A quick review of the building's tenants showed no Spartan Van Lines listed there.
Despite that, email correspondence and websites housing information about Spartan still shows the Flowood location as active.
"The paperwork says Doyletown, Pennsylvania. We're showing, you know, 232 Market Street, Flowood. They're showing they have locations in Chicago, in Orlando," said John O'Hara of the Better Business Bureau serving Mississippi.
3 On Your Side searched hundreds of public records and found a Spartan Van Lines in Miami, Florida, but, according to the paperwork, it had only been in business for about a year.
The Department of Transportation number Spartan shows on its website actually belongs to a company called Moving Systems Inc., based on Doylestown, Pennsylvania.
In the last two years, Moving Systems Inc. has had 22 DOT inspections, 13 with violations ranging from speeding to improper documentation.
Three of those involved employees driving more than the 14-hour duty period mandated by federal law.
"They've kind of been changing names every so often, the name of the company. So that's a lot of red flags," O'Hara said. "We have over 70 complaints on this company."
O'Hara said those complaints are from all over the U.S., and the Taffers' situation would be the first from a resident of Mississippi.
Those complaints are being handled in Pennsylvania, O'Hara explained, and he said Spartan is also being investigated by the Federal Motor Carrier Safety Administration and the U.S. Department of Transportation.
When DOT first contacted Taffer, an investigator said Spartan was claiming Taffer authorized the revised $15,000 estimate because he signed it.
There's one problem: Taffer said he never did that.

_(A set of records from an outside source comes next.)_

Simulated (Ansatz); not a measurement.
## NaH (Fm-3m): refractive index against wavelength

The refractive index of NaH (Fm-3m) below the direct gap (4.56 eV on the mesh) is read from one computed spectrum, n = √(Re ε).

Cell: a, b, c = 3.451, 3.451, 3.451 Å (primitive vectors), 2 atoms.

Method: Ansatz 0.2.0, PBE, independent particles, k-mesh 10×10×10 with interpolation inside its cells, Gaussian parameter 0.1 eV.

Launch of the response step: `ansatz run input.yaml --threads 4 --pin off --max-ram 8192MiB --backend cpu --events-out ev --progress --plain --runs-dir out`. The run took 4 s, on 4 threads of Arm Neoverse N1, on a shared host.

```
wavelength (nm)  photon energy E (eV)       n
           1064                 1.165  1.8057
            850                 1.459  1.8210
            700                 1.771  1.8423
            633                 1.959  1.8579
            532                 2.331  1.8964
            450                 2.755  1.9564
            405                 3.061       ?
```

"As soon as I saw that document, I said, 'I've never seen this before.' And then as it got to the bottom, I saw a signature that looked like mine," Taffer said.
Taffer pointed out similarities between a bill of lading he actually signed and the one he claims was a forgery.
"I now have physical proof on my side that they are not doing fair business acts. I don't know what moving can legally be allowed to do with DOT numbers and jacking up prices but I know it's against the law to forge somebody's signature on a contract," Taffer said.
3 On Your Side reached out to Spartan to ask about these concerns.
Susan, who identified herself as a customer service representative but refused to give a last name, said she had no knowledge of any forgery.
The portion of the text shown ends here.